A video of a young Nigerian girl being gang raped has revealed the extent of abuse against women in the country and prompted calls for a change in the law to provide better protection for women who report sexual crimes.

LAGOS, NIGERIA (SEPTEMBER 27, 2011) REUTERS -
The emergence on the internet of a video clip of a young Nigerian woman being gang raped by five male university students has revealed the extent of battering and abuse many women in the country have to endure daily, activists have said.

The hour long video of the young lady's ordeal was posted on the internet soon after the crime and was also circulated on mobile phones among students of Abia state University.

The university administration and Abia state police have denied the crime took place at the institution, prompting outrage among activists who say it shows the extent violence against women is covered up or goes unpunished in Nigeria.

A sustained campaign on social networks forced the police to resume their short investigations, which they had declared over as the victim had not come forward.

The Nigerian national assembly joined the debate and called on the police to re-open the investigation, which led to two arrests three days later based on names and photos posted online.

Jo Okei-Odumakin, president of Women Arise, an organisation spearheading women rights in Nigeria says sexual abuse and violence against women in Nigeria is common place.

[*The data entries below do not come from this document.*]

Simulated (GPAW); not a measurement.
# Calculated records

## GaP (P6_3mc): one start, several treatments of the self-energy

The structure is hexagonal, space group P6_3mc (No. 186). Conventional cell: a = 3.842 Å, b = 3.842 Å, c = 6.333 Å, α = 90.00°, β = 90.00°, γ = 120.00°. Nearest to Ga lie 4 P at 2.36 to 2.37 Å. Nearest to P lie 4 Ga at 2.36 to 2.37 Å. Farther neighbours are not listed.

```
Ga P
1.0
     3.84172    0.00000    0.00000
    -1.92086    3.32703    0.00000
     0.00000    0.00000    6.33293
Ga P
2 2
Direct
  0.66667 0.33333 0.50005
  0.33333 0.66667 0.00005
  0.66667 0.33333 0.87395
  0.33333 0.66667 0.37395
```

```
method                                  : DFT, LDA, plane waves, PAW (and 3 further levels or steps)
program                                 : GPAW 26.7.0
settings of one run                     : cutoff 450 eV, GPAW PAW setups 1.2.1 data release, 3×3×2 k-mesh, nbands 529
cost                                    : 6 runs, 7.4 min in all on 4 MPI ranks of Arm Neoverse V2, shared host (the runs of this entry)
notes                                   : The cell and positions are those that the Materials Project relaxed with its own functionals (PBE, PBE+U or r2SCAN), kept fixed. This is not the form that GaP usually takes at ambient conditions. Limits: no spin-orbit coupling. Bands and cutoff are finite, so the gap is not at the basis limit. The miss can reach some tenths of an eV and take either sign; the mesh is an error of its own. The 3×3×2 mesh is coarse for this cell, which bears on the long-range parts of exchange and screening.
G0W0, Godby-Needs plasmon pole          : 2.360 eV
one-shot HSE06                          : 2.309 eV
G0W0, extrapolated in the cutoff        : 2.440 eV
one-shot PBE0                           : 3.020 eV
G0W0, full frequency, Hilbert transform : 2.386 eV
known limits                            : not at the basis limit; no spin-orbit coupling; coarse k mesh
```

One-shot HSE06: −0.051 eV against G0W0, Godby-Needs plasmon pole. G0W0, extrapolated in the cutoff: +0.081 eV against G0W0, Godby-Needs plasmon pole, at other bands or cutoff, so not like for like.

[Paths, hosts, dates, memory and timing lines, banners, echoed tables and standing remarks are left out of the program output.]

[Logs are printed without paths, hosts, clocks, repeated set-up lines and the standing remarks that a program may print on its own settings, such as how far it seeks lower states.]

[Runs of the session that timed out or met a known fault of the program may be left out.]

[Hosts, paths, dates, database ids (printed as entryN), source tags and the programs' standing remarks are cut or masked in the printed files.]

"Women have been maimed, they have used acid to disfigure them because of one flimsy excuse or another and then, when we come to the question of rape, it has reached an alarming rate, it is a reoccurring decimal," she said.

But she also says that the fact the police are not prepared to admit the crime happened underlines the culture of silence she says is encouraged at all levels of society.

According to Amnesty International there were over 2,780 cases of rape in 2010 and already over 1591 cases in 2011.

But activists in Nigeria say the real figures are much higher considering the fact that most cases are never reported by the victims.

Rape is a taboo in Nigeria and majority of victims and their families chose not to report the crime or even talk about it openly.

"If such girls go to different churches or mosques you say what has befallen them, the father, the mother will be called, prayer will be offered, and they will tell the girl go in peace and forgive," said Okei-Odumakin.

On the streets of the sprawling commercial capital city of Lagos the fear of becoming a rape victim is real among women.

Recently a woman and her two children were raped in the densely populated suburb of Ajegunle and the culprits are still at large.

"I am scared about it and I am worried about it, because now I can't move around," said Ademiran Temitope, a student in Lagos.

"Around here you will be afraid to stay outside, all of a sudden you just see people rushing everywhere, they go inside," said Akanni Hannali, also a student in Lagos.

Abiola Akiyodi-Afolabi, a lawyer and chief executive Women Advocacy Research and Documentation, has been at the forefront of the campaign for an effective law system for crimes against women and men in Nigeria.

"We need to do a lot of restructuring, we need to do a lot of audit of our laws, look at how can the law better the women and also the men, but most importantly often what we see is that the law is always very discriminatory against women in Nigeria," she said.

Akiyodi-Afolabi also says the number of video clips posted on the internet of young Nigerian women being raped have risen in the last couple of months. In some cases people pay money to see the video. She's calling for an investigation into the worrying trend.

"Some places now what they do is to send it and ask people to pay, like 30 naira ( $0.19) or something like that, so we need to then be careful to see, to then start to understand what are the undertones, why all of a sudden is it becoming more. Three months ago I had a call about a young lady in Ofa (town) was gang raped and they put it on video and they sent it around then you wonder what form of rape would lead to somebody having a video and the video they send?" said Akiyode-Afolabi.

Activists have urged the Nigerian government to protect its citizens and all persons within its territory against violation of their rights and ensure that when these rights are violated, the crime is investigated properly and the perpetrators are punished.

Nigeria has ratified Article 4 of the Protocal on the Rights of Women in Africa, which stipulates that Nigeria shall take appropriate and give effective measures to eliminate violence against women and assist victims obtain justice.

Two people have been arrested in connection with the Abia gang-rape sage.